Great Expectations book review
What is it about coming to the end of one calendar year and beginning a new one that leads us to think our lives are going to improve? We go to bed shortly after midnight brimming with great expectations and too much eggnog, and wake up the next morning the same person, in the same body, feeling perhaps a little rough around the edges. By the end of January the resolution to transform ourselves has faded, and we’ve mostly accepted that we are who we are, for better or worse. Which is probably a good thing.
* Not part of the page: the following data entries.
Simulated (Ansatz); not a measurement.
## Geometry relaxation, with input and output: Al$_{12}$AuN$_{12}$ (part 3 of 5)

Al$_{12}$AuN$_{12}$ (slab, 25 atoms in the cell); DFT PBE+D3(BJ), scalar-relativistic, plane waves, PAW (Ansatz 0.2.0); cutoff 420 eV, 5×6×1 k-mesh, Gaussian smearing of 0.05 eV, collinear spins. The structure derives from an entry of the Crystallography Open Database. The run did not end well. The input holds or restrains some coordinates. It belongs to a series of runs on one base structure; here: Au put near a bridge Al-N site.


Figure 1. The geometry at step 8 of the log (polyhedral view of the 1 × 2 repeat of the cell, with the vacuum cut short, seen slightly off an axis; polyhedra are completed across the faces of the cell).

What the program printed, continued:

Speaking for myself, I’m contemplating the new year with rather diminished expectations. This is partly the result of my own personal losses and partly due to a year of “fake news”, bizarre presidential tweets, and egregious missteps by men wielding power. If we can get to the end of 2018 without it all being smashed to smithereens – well, that at least will be something.
At any rate, it seems appropriate to begin the new year with Charles Dickens’ penultimate completed novel, Great Expectations (1861). I first made my way through my grandmother’s collection of Dickens when I was 12. Like her, I still go back to Dickens when I’m short of things to read. And they’re just as satisfying. The story of young Pip and his misguided aspirations is one of my favourites. The image of Miss Havisham in her faded, decrepit wedding gown stands out for most people, but there are so many strong characters: cruel but beautiful Estella, trained to toy with Pip and break his heart; the terrifying man in the marshes, trapped in a leg iron, who secretly plays such a vital role in Pip’s life; the gentlemanly Herbert Pocket, passionate and inept, but always hopeful of making his fortune, and the mild, sweet-natured Joe Gargery, Pip’s brother-in-law and surrogate father. They are the kind of characters who become friends as you read them, and linger on afterwards. In my case, for a lifetime.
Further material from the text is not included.